19. What is the Earth in Reality within the Macrocosm?

The consciousness of the seer finds the macrocosm increasingly alive, the more his vision penetrates into the past. In the far distant past, the macrocosm so lives that there ceases to be any question of ‘calculating’ the manifestations of its life. Out of this living condition man is then brought forth as a separate being, while the macrocosm enters more and more into the ‘calculable’ sphere.

But in this it undergoes a slow process of death. In the same measure in which man — the microcosm — arises as an independent being from the macrocosm, the macrocosm dies.

In the present cosmic time, a dead macrocosm is existing. But it was not only man who arose in the process of its evolution. The Earth too came forth out of the macrocosm.

Deriving from the Earth the forces for his self-consciousness, man is far too close to it in his inner life to perceive its nature clearly. In the age of the Spiritual Soul, with the full unfolding of self-consciousness, we have grown accustomed to focus our attention on the spatial magnitude of the Universe, and to look on the Earth as a speck of dust, insignificant compared to the great universe of physical space.

Hence it will seem strange, to begin with, when spiritual vision unfolds the true cosmic significance of this alleged ‘particle of dust.’

In the mineral ground of the Earth the other kingdoms of Nature — the animal and plant kingdoms — are imbedded. In all this there live the forces which manifest themselves in varied forms of appearance through the seasons. Consider the world of plants. In autumn and winter it manifests the physically dying forces. In this form of appearance, the consciousness of the seer perceives the nature of those forces which have brought about the gradual death of the macrocosm. In spring and summer, forces of growth, springing and sprouting forces, show themselves in the plant life. In the growing, sprouting process, the seer's consciousness perceives not only what brings forth the abundant blessing of the plant life for the given year, but an excess. It is an excess of germinating force. The plants contain more germinating force than they expend upon the growth of foliage, flower and fruit. For the consciousness of the seer, this excess of germinating force flows out into the extra-earthly macrocosm.

Now in the same manner a surplus of force streams out from the mineral kingdom to the extra-earthly Cosmos. This force has the task of carrying the forces from the plant-world to the right places in the macrocosm. Under the influence of the mineral forces, the plant-forces become a newly fashioned picture of a macrocosm.

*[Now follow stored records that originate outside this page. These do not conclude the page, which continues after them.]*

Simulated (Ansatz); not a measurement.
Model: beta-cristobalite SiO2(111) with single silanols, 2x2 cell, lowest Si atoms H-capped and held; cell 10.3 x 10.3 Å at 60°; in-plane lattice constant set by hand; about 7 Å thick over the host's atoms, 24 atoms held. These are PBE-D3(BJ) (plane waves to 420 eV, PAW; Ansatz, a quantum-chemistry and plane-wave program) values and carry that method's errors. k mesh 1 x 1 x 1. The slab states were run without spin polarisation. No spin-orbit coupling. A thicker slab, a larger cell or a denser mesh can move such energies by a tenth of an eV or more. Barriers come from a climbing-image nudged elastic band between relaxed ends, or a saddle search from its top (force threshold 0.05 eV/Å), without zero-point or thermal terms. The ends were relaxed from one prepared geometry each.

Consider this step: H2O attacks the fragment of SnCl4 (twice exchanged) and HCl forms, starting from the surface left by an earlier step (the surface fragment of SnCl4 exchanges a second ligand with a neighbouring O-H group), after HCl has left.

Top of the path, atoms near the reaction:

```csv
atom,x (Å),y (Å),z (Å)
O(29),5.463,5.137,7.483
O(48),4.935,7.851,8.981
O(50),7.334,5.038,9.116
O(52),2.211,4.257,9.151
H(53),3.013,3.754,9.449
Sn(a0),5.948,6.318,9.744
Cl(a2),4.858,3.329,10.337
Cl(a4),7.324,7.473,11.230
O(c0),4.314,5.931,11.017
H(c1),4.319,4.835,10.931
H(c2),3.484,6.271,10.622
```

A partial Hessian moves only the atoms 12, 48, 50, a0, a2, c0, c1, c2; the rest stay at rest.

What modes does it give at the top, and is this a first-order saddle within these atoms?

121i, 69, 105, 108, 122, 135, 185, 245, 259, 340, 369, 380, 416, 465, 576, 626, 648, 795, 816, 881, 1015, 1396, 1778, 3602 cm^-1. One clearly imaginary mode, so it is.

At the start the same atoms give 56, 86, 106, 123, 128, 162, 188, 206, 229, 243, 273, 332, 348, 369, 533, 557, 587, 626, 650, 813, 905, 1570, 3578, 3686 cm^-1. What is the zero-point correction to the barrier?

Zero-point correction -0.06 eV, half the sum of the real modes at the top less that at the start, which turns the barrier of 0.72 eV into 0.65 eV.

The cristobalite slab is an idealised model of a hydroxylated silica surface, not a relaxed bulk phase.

Likewise there are forces proceeding from the animal nature. These however do not work, like the plant and mineral forces, radiating from the Earth. They work in such a way that the plant-nature, which the mineral forces carry in clear formation into the great Universe, is gathered into a sphere, so that the picture arises of a macrocosm compact and self-contained on all sides.

It is thus the spirit-seeing consciousness beholds the essence of the earthly realm, which stands as a new, life-kindling element within the dead and dying macrocosm.

As when the old plant has died and fallen away, the new plant, however large, is formed again from the seed in space so insignificant and small — so while the old dead macrocosm falls asunder a new macrocosm is coming forth from this ‘speck of dust,’ the Earth.

It is a true contemplation of the Earth-nature which sees in it on all hands a germinating universe. We only learn to understand the kingdoms of Nature around us when we feel in them the presence of this germinating life.

In the midst of it man fulfils his Earth-existence. He partakes in the germinating life as well as in the dead and dying. From the dead he derives the forces of his thought. In the past, when the forces of his thought were coming forth from the still living macrocosm, they did not provide the foundation for self-conscious humanity. They lived, as growth forces, in a human being who did not yet possess self-consciousness. For themselves, the forces of thought must not have life of their own if they are to provide a basis for the free self-consciousness of man. With the macrocosm whose life has gone out, they for themselves must be the dead shadows of what once was living in the primeval Cosmos.

On the other side man shares in the germinating life of the Earth, from which he has the forces of his will. These forces are indeed life itself, but with his self-consciousness man does not take part in their real nature. Deep down within the human being they radiate into the shadows of his thought. The shadows of thought flow through them, and in the flowing of free thought as it unfolds within the germinating earthly nature, the full and free human self-consciousness enters into man during this age of the Spiritual Soul.

The past throwing its shadows, the future fraught with the germs of a new reality meet in the human being; and their meeting constitutes the human life of present time.

That these things are so, is clearly revealed to the consciousness of the seer the moment he enters that spirit-region which immediately adjoins the physical and in which the active presence of Michael is found.

The life of all this earthly realm becomes clear and transparent when we feel at its foundation the germ of a new Universe. Every single plant and stone appears in a new light to the soul of man when he becomes aware that each of these creations is contributing by its life or by its form to this great fact: that the Earth in its unity is an embryo — the seed of a macrocosm newly rising into life.

One should but try to make the thought of these things fully living in oneself, and one will feel how much it may signify for the human heart and mind.

(January, 1925)

Further Leading Thoughts issued from the Goetheanum for the Anthroposophical Society (in connection with the foregoing study: What is the Earth in reality within the Macrocosm?)

153. In the beginning of the age of the Spiritual Soul, it became the custom to turn attention to the physically spatial greatness of the Universe. Impressed above all by this immensity of physical appearance, men speak of the Earth as a mere speck of dust within the Universe.

154. To the consciousness of the seer this ‘speck of dust,’ the Earth, is revealed as the germ and beginning of a new-rising Macrocosm, while the old Macrocosm appears as a thing whose life has died away. For the old Macrocosm had to die, that man might sever himself from it with full Self-consciousness.

155. In the cosmic present, man partakes with the Thought forces that make him free, in the dead Macrocosm; and with the Will-forces, whose essence is concealed from him, in the germinating of this Earth-existence — the Macrocosm newly springing into life.